Lily Reich had a training in embroidery when she in 1908 began working for Josef Hoffmann and the Wiener Werkstätte. In 1911 Reich began studying at the Höhere Fachschule für Dekorationskunst in Berlin under Else Oppler-Legband, while also working on the design for shop windows and interior architecture, including a youth center in Charlottenburg and a worker’s apartment for the exhibition Die Frau in Haus und Beruf in Berlin 1912. During the same year, Reich joined the Deutscher Werkbund, for which she became the first woman on the board in 1920.
In 1914, Reich founded her own studio from which she a.o. designed the Haus der Frau display at the first Deutscher Werkbund exhibition in Cologne. In 1924 Reich founded her own design and fashion studio in Frankfurt am Main which moved to Berlin three years later.

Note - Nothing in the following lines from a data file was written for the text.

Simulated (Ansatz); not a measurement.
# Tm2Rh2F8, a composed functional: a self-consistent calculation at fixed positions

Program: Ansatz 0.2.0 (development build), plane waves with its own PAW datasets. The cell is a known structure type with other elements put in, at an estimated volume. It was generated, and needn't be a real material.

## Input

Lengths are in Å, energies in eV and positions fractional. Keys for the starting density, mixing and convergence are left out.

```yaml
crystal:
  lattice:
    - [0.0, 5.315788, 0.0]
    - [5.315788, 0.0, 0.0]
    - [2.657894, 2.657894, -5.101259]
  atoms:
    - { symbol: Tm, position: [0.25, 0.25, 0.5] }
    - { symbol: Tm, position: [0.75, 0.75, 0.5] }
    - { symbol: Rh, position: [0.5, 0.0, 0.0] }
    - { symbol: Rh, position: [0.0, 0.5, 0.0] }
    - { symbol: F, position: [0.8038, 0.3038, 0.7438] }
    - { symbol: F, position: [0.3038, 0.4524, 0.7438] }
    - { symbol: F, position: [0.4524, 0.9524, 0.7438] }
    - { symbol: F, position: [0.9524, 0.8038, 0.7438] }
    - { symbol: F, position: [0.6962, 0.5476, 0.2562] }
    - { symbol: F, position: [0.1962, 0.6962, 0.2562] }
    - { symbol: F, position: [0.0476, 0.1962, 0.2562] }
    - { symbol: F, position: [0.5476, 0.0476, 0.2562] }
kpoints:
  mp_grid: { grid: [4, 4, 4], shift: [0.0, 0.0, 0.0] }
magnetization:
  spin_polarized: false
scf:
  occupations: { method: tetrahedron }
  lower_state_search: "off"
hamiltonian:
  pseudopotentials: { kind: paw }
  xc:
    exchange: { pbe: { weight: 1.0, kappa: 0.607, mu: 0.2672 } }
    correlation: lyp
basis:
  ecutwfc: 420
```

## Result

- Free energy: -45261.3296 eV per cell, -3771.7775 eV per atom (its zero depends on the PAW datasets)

Reich began working with the architect Ludwig Mies van der Rohe and together they worked on the exhibition halls of the Deutscher Werkbund’s which resulted in the area Weissenhofsiedlung. For the exhibition, van der Rohe, who had become vice president of the Werkbund in 1926, designed a house with portable walls, as well as interiors including the tube steel armchairs MR10 and MR20 Weissenhof sessel which were an innovation in the design world.
In 1927 Mies van der Rohe also exhibited the MR10 and MR20 at the Die Mode der Dame exhibition in Berlin, where he, once again together with Reich had made the stand/café for the German Silk manufacturers. They also worked together on the International Exposition in Barcelona in 1929. For the latter, they designed the Barcelona chair.
For the Deutsche Bauausstellung in Berlin in 1931, Reich designed a ground-floor residential building, the interior design of two apartments. For Mies van der Rohe, Riech designed several furniture for buildings by his design, of these pieces the GT79 table, made by Thonet with steel pipe legs and a glass top is one of the most known.
In 1932 Reich became the head of the finishing department and the weaving workshop of the Bauhaus school in Dessau and Berlin. Two years later she designed the glass, porcelain, and ceramics section at the exhibition Deutsches Volk – Deutsches Arbeit in Berlin. Together with van der Rohe, Reich designed the textile industry section of the German pavilion at the World’s Fair in Paris in 1937.
During WWII, Reich Berlin's studio was destroyed in an air raid. After the war, Reich was a lecturer at the Hochschule für Bildenede Kunst while also working in architecture, design, textiles, and fashion from her new studio in Berlin. She also continued her work with Deutscher Werkbund.
Lily Reich died in 1947 at the age of 62. Reich’s recognition as a designer came almost 50 years after her death, with a retrospective exhibition at the Museum of Modern Art in New York in 1996. It has been speculated that Lilly Reich was behind Mies' international success as a furniture designer.